Using DVC and Nix for asset version control

Git is the version control tool of choice for most people. One area it unforunately lacks in is storage of very large files, especially binary files. Git-LFS, the official solution to this problem, is sub-par and according to many anecdotes, not worth the trouble.

DVC is a good candidate for an alternative. Originating from the machine learning community, it has some odd quirks (content-addressing files via insecure MD5 hashes, analytics spyware), but nothing a couple patches can’t fix. Patching DVC to use SHA256 instead of MD5 and JSON for its .dvc files instead of YAML creates a workable tool for dealing with large files.

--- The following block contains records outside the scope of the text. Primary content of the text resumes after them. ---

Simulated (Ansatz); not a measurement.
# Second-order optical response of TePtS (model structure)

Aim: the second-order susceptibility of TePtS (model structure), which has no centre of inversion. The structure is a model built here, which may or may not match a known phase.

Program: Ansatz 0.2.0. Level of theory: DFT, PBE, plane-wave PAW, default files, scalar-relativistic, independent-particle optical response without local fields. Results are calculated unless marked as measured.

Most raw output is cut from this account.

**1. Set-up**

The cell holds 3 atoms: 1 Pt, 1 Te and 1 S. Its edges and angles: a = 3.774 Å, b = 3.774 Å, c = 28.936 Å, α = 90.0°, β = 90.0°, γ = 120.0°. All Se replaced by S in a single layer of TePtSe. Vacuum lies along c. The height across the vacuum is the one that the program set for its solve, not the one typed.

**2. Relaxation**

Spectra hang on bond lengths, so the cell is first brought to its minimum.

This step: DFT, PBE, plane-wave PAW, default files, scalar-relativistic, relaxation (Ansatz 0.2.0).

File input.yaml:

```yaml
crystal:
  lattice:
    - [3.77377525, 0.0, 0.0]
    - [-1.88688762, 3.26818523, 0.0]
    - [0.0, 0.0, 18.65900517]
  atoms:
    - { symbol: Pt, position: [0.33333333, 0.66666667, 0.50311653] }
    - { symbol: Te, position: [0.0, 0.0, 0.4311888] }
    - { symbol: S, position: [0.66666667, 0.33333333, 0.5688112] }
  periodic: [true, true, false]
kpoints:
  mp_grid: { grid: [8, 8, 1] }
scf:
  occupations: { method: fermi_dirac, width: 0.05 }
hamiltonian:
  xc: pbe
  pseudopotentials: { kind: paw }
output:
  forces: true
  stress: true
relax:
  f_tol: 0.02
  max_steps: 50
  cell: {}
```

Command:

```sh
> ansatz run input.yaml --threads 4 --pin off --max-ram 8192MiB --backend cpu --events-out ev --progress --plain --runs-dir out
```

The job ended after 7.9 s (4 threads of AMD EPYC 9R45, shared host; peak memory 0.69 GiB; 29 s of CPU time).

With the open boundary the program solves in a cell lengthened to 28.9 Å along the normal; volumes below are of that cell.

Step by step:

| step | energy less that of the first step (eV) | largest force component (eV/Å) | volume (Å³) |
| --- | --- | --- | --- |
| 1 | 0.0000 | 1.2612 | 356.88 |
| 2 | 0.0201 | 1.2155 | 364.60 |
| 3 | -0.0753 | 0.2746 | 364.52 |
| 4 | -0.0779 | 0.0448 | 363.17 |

DVC uploads files to a configurable remote, such as an S3 bucket and leaves a .dvc file in the Git repo, containing the SHA256 hash of the file. The file is named by its hash on the remote, so knowing the hash as well as a base URL is enough to download it. DVC asset files can be fetched with Nix by simply reading the .dvc file as JSON and reconstructing the URL from the hash.

{ fetchurl }:

{ cdnURL ? "https://cdn.privatevoid.net/assets", index }:

let
  dvc = builtins.fromJSON (builtins.readFile index);

  inherit (builtins.head dvc.outs) sha256 path;

  hashPrefix = builtins.substring 0 2 sha256;
  hashSuffix = builtins.substring 2 (-1) sha256;
in

fetchurl {
  name = path;
  url = "${cdnURL}/${hashPrefix}/${hashSuffix}";
  inherit sha256;
}

This idea can be expanded to automatically replacing all the files endng with .dvc in a source tree with the assets as downloaded by fetchurl. As such, a source directory with DVC-managed files in it can be passed into a Nix build using something as simple as src = hydrateAssetDirectory ./.;.